Nigerian artistes should grow up and start respecting their contracts

Freedom like Brymo said, is a kind of prison.

Maybe the artiste was referring to himself (and now many artistes) when he tried to leave his then record label, Chocolate City.

You see, as the story goes, Brymo had signed a contract with the label with an agreed upon stipulated number of years he’d spend with the label and then one day, he chose to opt out before his contract had expired.

Why?

Every artiste’s dream is to fly on their own one day.

However, that dream is curtailed at the early, hungry stage when they are only full of desire, passion and a zeal to make it. And so they are humble and they succumb to whatever offer is given to them at that point because what more could they have asked for to kick-start that journey.

Then they grow and so does the label.

There are two ways an artiste and their labels part ways- either by agreement or by disagreement.

Asides waiting out one’s stipulated time and then mutually choosing not to renew the contract, a record label can choose to terminate a contract like in Trybe Records/Eva Alordiah’s case with immediate effect if the said artistes aren’t bringing returns.

Most times, these artistes grow more than the label and decide they don’t need the label anymore. They can now fly on their own. Once that thought sets in, it seems like the scales have cleared from their eyes.

They begin to notice they are either being cheated by the label or enough isn’t being done for them as regards how much ‘input’ they are giving to the company [even if this has been happening for a while by the label intentionally].

Bitter fights and disagreement ensues both privately and publicly which in turn ends in court cases and [social] media shaming.

Now the question is, why don’t the artiste await their contract’s expiration? Are their wings that big that they can no longer be contained in the same room with the label?

Runtown may not be able to perform with his stage name anymore should his court injunction fall through.

Whatever other name he may choose to come up with may take a while to gain the same traction his current and soon-to-be defunct stage name has garnered. In addition to that, he can’t perform at any show or record music.

Basically his career would be shut down for the period his label chooses because you see, at the end of the day, while these artiste choose to make such careless decisions, they forget these labels still have the upper hand as long as said artistes signed a binding contract.

Except the artiste has a pretty good lawyer to battle it out in court, then we can flip the script.

But is it all worth it?

A binding contract may seem like a piece of paper to the overzealous newbie who feels he or she can be the next big thing in music. And so they hastily and excitedly sign whatever is put in front of them, with or without a lawyer present to explain the terms and conditions of that contract.

It doesn’t matter at that point.

All that matters is getting started on that music and hitting that road to fame and fortune until it later comes to bite them in the butt.

And then they realize Freedom isn’t so much fun after all.

No one is saying artistes shouldn’t grow to surpass the level they started out on.

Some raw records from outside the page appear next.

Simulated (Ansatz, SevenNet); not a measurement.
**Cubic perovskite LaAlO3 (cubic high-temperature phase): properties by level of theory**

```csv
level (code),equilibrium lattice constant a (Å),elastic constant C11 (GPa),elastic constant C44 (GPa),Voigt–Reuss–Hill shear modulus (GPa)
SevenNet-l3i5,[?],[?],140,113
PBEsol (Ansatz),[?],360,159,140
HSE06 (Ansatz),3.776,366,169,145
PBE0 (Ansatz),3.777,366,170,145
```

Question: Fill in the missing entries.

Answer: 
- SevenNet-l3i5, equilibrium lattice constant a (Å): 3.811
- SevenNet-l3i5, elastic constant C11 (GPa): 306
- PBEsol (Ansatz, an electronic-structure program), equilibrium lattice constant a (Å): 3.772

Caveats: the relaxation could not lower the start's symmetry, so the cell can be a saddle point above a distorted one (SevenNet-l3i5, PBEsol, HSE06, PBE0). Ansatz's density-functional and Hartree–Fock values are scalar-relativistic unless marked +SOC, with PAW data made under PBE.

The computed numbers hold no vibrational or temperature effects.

That is the dream of everyone, including the fans. Because you see, supply has to be equal to demand and so the more demand from the fans, the more growth.

Respecting that signature however, is all that it takes to have a peaceful continuation of the artiste’s journey to greatness when it is time to. It wont cost a dime of ceaseless legal battles and whatnot.

Wizkid, Jesse Jagz, et al are perfect examples of artistes who waited to exhale.